Updated: Aug 24, 2020

Tenet

Director: Christopher Nolan


Be quiet, my over stimulated brain. Watching Nolan’s newest offering ‘Tenet’ is like putting your mind through a two-hour rollercoaster of plot twists and turns so clever and cleverly rendered you actually are mesmerised by what is going on without quite understanding the why … or the how for that matter?

I totally enjoyed the experience though I left the movie theatre with only one clear piece of knowledge. There will be a ‘Tenet 2.0’… (I think? Hmmmmm?)


This leads me to the perplexing story line of espionage and a world-ending threat that is coming from the future and that the past may just divert ... if only it can stop that future possibility from occurring although it already has. See what I mean? Clear as mud.


But the plot paradox seriously didn’t matter as the cinematography is mesmerising and the cast is sterling. John David Washington (Denzel Washington’s eldest) is 'the protagonist’, Michael Caine plays some sort of spy-master bureaucrat, Dimple Kapadia is an arms-dealing matriarch, Kenneth Branagh plays a seriously bad-arse Russian squillionaire, and Australia’s Elizabeth Debicki is convincing as the ice-maiden wife of the bad guy and love interest of the good guy.

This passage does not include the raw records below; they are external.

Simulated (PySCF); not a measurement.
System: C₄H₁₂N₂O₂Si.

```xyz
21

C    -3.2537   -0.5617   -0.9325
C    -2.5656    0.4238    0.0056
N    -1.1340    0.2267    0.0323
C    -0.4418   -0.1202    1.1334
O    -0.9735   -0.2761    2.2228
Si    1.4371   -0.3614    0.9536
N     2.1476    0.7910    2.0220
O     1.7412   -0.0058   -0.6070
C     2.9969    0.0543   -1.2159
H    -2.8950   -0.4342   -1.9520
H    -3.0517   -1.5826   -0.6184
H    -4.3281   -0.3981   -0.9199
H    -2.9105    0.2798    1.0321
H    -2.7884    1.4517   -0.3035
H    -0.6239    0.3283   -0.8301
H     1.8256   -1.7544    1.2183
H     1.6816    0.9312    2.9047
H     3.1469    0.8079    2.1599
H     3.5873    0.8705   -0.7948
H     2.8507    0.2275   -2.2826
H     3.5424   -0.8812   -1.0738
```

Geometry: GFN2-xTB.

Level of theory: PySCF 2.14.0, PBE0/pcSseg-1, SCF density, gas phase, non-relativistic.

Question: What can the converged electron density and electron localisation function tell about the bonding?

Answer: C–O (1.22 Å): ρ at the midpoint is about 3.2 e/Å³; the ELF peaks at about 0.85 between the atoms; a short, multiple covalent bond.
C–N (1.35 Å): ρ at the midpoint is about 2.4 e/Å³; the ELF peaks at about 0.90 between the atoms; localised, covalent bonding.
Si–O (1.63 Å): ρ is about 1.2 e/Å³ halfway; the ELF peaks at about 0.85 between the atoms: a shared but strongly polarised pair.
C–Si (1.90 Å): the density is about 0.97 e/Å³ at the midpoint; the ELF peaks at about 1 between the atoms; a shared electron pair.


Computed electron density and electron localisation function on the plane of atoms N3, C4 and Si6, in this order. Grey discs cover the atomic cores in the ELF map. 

The head-scratching mystery of ‘Tenet’ contains absolute poetry within the extraordinarily electrifying scenes and perplexing narrative … one particular swan dive from a super yacht into the big blue ocean conjures the most magical symbol of freedom.


I truly believe this is but the first in a series of 'Tenet' sequels but as the story-line of ‘Tenet’ has just saved the world from a future devastation are there still movies now to make?


I draw your attention to the 'grandfather paradox' of time travel. The name comes from the common example used to explain a temporal inconsistency that could occur if a person travels into the past and kills his or her own grandfather before the conception of his or her father or mother. An impossibility as our logic would have us believe, for this would prevent the time traveller's existence in the first place?


Nolan’s ‘Tenet' in its entirety is a little like the above conundrum but do go see, our movie theatres need your bums on their seats and your imaginations over stimulated by Nolan’s extraordinary feat of cinema.